Apartheid was driven by an economy of exploitation where labour was secured through the violation the national social contract to enable an exploitative state meet the needs of capital.  Migration, health, education, transport and housing were all controlled to fortify both capital and state.  Even today I benefit from Apartheid policies as I draw on my tertiary qualifications, my power within social situations and my social networks.   The nation continues to prioritise the needs of capital in its economic and social decision making, thereby marginalising the majority.  Is it possible to change what seems to be the natural order of things?  Am I just being idealistic?

Justice demands accountability and acknowledgement.  My humanity must be bound with the humanity and experience of my neighbours.   As long as I continue to benefit from exploitation and the warping of our South African social contract, I am implicated.

So how do we create a new social order?  “Charity” is a dirty word. The term speaks of placing people into disempowered positions in order to assist them – or worst still — to appeal to others to support you to assist them.  We speak of “the poor”, “the poorest of the poor”, “the street kids”, “the teenage mothers”, “informal settlements” in easy terms, eliding their stories and power into a disembodied poverty.  This is a poverty that impoverishes us all, increasing our feelings of power, but decreasing our humanness.

Until recently I placed trust in the tools of community development where we “create opportunities” for people who have been disadvantaged by society, so that they can work hard and step out of poverty to join our comfortable life.  Yet increasingly this focus on creating opportunities “for them” to access prosperity – albeit in partnership with “them” is not sitting comfortably.

A one-sided view, focusing only on those who are in need is just one side of the story.  If my relative wealth and advantage is intrinsically bound with exploitative, unfair competition and systematic injustice over generations, then I must be integrally connected with the process of redress.  I need to be factored into this story of development.  This needs to move further than economic empowerment to a real realigning of relationship that has been so twisted over such a long time.

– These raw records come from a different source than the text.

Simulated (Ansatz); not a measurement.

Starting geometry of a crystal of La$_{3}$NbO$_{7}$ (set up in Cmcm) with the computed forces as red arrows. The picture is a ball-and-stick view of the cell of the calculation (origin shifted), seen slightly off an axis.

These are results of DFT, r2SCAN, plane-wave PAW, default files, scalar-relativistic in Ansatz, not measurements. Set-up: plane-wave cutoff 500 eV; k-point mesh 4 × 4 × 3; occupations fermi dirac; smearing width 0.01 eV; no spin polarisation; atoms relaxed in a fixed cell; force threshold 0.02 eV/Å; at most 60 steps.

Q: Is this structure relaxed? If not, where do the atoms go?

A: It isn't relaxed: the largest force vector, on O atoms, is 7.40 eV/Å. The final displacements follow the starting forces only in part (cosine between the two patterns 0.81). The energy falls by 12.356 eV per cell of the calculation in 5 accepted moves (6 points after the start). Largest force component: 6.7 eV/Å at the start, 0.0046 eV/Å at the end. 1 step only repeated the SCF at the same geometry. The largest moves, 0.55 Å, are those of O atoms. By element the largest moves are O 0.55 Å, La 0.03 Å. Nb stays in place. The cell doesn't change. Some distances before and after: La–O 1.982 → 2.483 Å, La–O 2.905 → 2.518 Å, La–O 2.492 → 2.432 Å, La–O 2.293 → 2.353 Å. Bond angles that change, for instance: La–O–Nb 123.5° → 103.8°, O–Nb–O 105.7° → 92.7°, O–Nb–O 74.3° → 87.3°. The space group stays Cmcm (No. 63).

The devastation of apartheid was of a magnitude that cannot be restored, yet some effort at repair must be attempted.  The misuse of power has been such that I need to make myself vulnerable in the process of remedy.  History needs to be recognised and acknowledged.   Stories need to be told and heard.  And someone needs to be accountable.    I must express my deep regret about what has happened.   And I need to participate in thoughtful strategies to share my access to wealth in order to repair our social contract.   My side of the social contract with other South Africans now has to be bound into real redress of deep social injustice – not social development or heavens forbid, charity.